Failed to deserialize on-disk vector batch

Fail to query job result with offset greater than ~ ?offset=1200000

The job input is about 73GB and 432M rows…
The job completed successfuly.

It is very similar to UI Run - Why does the SELECT * row count not match COUNT(*)? where the statement mentios 1M result limit for a REST api calls…

Yet I’m not convinced that we have a truncated output problem, as I can see on dremio-executor a ‘result’ file of 73GB which I assume correct, and I think has all query records (I believe - looking at it’s size - it is no truncated, at least shouldn’t be…).

So we use REST to get result data with an offset

curl -X GET --header ‘Content-Type: application/json’ --header ‘Accept: application/json’ -H “Authorization: Bearer $TOKEN” -v ${IP}:9047/api/v3/job/17b76125-2cbb-2d8c-b48a-56085d87d800/results?offset=5600000&limit=500

It woks well untill something like offset=1200000

Then dremio-master throws

Caused by: java.io.IOException: Failed to deserialize on-disk vector batch

com.google.protobuf.InvalidProtocolBufferException$InvalidWireTypeException: Protocol message tag had invalid wire type.

Why I think the problem could be something else than 1M result truncate ?

  • Well, the file has 73GB which is consistent with all expected data.
  • I did update the 2x planner.output_limit_size from 1M to 2M (2000000) - but it did not affect at all the offset=12000000 data cut-off, it still fails at the same data size…

So what other issue (or limit) could cause the error while fetching the results of a dremio job?

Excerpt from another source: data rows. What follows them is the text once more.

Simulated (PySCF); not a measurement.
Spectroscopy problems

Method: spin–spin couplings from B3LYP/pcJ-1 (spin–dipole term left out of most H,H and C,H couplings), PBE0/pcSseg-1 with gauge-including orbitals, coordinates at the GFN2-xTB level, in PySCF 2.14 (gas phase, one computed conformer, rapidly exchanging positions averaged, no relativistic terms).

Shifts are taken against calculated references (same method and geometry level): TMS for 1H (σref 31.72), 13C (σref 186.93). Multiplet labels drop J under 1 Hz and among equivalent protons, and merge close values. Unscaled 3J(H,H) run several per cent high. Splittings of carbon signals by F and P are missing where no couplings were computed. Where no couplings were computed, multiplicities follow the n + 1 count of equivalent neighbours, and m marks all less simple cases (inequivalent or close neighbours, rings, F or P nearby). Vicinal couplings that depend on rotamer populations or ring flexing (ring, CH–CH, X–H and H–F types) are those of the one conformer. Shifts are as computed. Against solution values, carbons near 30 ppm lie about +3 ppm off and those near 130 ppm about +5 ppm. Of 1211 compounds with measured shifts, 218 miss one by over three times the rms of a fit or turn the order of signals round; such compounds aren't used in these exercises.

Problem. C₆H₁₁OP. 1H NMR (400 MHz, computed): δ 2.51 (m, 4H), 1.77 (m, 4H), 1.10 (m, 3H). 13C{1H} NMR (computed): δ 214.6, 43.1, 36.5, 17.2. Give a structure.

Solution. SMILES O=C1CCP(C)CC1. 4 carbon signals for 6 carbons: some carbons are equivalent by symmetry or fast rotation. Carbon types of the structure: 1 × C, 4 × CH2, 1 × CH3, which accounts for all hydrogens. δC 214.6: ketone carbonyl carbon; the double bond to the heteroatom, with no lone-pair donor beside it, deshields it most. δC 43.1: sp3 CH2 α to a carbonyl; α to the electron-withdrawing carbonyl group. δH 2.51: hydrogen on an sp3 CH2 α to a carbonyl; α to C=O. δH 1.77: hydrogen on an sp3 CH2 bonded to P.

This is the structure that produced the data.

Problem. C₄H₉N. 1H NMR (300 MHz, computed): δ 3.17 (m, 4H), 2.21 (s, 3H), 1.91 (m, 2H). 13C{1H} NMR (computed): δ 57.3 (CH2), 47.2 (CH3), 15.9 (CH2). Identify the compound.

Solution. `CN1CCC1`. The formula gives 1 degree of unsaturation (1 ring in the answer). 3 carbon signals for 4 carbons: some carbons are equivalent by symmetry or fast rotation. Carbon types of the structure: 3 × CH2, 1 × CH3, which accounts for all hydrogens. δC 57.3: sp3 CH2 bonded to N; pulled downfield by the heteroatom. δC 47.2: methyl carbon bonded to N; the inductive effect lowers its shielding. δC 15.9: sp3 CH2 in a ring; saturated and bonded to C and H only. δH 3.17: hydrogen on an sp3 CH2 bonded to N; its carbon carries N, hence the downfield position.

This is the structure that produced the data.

Tested on dremio 25.x and 26.0.0 (with mostly default settings)

Workaround
We run multiple SQL queries with OFFSET and LIMIT… and glue the result together…

To be considered:
Would no-truncate call with ODBC/JDBC driver work at all, since planner.output_limit_size did not affect current behavior (while it should if the thesis for REST API call 1M result truncate were correct). Maybe the issue is somewhere else…

Have a nice day
Jakub

Hi Jakub

Both REST and UI queries will spool their results to disk so that you can use the REST API to later go back and query the job results. There’s also background clean up for these job results. If your use case is to query 1M+ records and especially wide records, I think using Flight SQL would be faster and more efficient. You don’t have the serialization overhead with legacy ODBC/JDBC and more importantly you aren’t spooling any intermediary results to disk.

You can also see details about the job results spooling in the execution plans. For the REST job, you’ll see an Arrow writer that writes multiples files up to around 1M total records. Whereas with ODBC/JDBC, the results are streamed back without the Arrow writer through the top level screen operator.